Closed Hannibal046 closed 2 years ago
Yes @Hannibal046 you are right. I haven't tried with N > 2 due to computational budget.
@Ravoxsg Thanks for your reply ! I am wondering have you ever conduct some experiments to verify the distribution shift from training set to test set ? I get so confused in this phenomenon https://github.com/yixinL7/SimCLS/issues/16
@Hannibal046 this is actually what we see in the paper when comparing the base setup and transfer setup. On CNNDM with PEGASUS, we get around 9% relative improvement (Table 4 bottom block). But in the transfer setup, we only get around 5% relative improvement (Table 5). But 5% on top of SOTA is good :) thus motivating to use the transfer setup.
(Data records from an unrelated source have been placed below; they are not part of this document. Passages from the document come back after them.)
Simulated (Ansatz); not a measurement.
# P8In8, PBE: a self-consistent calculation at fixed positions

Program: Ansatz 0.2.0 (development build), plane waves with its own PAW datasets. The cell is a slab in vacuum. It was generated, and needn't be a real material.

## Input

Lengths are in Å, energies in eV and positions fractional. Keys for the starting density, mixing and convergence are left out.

@Ravoxsg , Hi, Thanks for reply. In my opinion, the premise of the base setup and transfer setup is the existence of train-test distribution shift. Using transfer setup did improve the summarization quality even using beam search compared with base setup because of more data. But these are the results of test set. My question is about the train set. I sample 2,000 samples of train set of CNNDM and use fine-tuned bart-large to generate candidates , surprisingly to find that train set gives almost identical results with test set, even the model got fine tuned on it.
@Hannibal046 interesting finding. This suggests that the model is still quite under-fitting the data, at least with regards to ROUGE. I am not sure I understand fully the sentence"Using transfer setup did improve the summarization quality even using beam search compared with base setup because of more data." Transfer setup means using at inference a base model fine-tuned on 100% of the training set ; while base setup means using a base model fine-tuned on 50% of the training set. One could also train the re-ranker in a transfer setup fashion, meaning to train on the outputs of the model fine-tuned on 100% of the training set. This is generally super bad ML practice to train again on outputs of a model trained on this same data ; but your findings suggest that this could be explored in this summarization setup.
Yes. I totally agree this is a bad ML practice, and I am also quite confused about this finding..
Hi, Thanks for your great work. I am curious about the 3.3 Tackling Training and Inference Gap part, you split the training data 2-fold and cross generate the data in the other half. So, in theory, if you split your training data into more parts (i.e. N-fold with a large N), the distribution of training set for ranking is more close to that of test set. Have you ever tried such experiments ? Why just choosing 2-fold split ?